Using AI generated music in performances or projects can increase legal risk, including the risk of copyright infringement or the risk of violating another's rights in their voice and likeness. There are three general types of risk involved in the use of AI generated music:
- The risk that an AI generated output contains elements of preexisting copyrighted materials;
- The risk that an AI generated output mimics the voice and likeness of a well-known celebrity; and
- The risk that an AI generated output created by a third party might be copyrighted.
In addition, you should consider the moral and ethical implications of using fully AI generated songs.
In the United States, some AI generated outputs might be copyrighted.

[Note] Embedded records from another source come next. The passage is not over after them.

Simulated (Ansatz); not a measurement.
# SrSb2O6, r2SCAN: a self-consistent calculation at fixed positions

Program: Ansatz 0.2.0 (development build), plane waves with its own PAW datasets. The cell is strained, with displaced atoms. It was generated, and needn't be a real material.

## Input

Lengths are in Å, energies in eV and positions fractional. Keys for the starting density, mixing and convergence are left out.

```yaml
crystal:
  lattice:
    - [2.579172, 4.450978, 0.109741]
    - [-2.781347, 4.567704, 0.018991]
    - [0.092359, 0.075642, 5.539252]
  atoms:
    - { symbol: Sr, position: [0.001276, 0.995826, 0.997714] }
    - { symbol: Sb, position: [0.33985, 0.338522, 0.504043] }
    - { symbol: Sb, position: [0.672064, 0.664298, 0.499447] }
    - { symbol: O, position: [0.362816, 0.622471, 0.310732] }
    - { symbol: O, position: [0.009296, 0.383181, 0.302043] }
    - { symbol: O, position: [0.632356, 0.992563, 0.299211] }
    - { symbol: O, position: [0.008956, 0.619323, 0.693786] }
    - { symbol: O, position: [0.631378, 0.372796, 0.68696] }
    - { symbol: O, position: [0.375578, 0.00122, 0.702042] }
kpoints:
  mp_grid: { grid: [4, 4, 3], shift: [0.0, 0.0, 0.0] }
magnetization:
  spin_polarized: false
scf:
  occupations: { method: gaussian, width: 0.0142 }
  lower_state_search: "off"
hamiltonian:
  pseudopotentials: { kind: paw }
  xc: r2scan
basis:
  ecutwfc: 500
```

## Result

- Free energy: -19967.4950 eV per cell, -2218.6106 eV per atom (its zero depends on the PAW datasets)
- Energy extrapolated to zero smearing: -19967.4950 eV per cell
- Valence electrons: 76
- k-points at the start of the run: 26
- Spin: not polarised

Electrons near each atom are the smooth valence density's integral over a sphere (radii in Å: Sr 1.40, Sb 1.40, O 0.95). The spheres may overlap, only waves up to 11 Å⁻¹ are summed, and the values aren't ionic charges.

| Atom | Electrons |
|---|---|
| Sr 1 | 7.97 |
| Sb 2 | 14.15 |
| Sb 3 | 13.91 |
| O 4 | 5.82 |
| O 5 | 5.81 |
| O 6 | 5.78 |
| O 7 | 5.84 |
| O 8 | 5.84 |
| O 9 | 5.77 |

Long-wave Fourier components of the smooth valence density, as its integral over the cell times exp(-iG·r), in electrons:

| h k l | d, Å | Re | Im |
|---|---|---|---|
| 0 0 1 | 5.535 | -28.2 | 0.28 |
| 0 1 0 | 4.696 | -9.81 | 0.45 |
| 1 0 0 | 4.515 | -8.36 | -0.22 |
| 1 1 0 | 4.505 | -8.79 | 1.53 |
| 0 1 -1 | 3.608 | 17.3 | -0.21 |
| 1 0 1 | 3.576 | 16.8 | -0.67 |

The United States currently confers copyright protection in works (e.g., music, art, and literature) that are created by humans. In Part 2 of the United States Copyright Office's Report on Copyright and Artificial Intelligence, the Copyright Office reiterated the following key principles of copyright law in the United States vis-a-vis AI generated works relevant to this discussion:
- Fully AI-generated works are not copyrightable in the United States. Fully AI-generated works (i.e., works created without significant human involvement) are not copyrightable in the United States. Consequently, they may be used without permission in the United States. Currently, merely entering prompts does not qualify as human authorship over the AI generated output.
- Works created by AI and humans are partially copyrightable in the United States. Works that are created by both AI and humans are copyrightable to the extent of the human's contribution to the work. For example, if a human writes a musical work but uses AI to generate the sound recording, then the musical work will be copyrighted but the sound recording will not be, even though the individual "entered" the musical work into the AI system in order to generate the sound recording.
- AI generated outputs arranged by a human can qualify for copyright protection as a "compilation". Human authors may claim copyright ownership in a work as a whole if they select, coordinate, and arrange AI-generated material in a creative way. For example, an author who writes a story, uses AI to generate images for the story, and then combines both the story and the images together and claim a copyright interest in the entire work as presented. However, the author cannot claim a copyright interest in the individual images. In other words, no one else can arrange the AI generated images in the same way.
[1].
Foreign jurisdictions might confer a copyright interest in fully AI-generated works.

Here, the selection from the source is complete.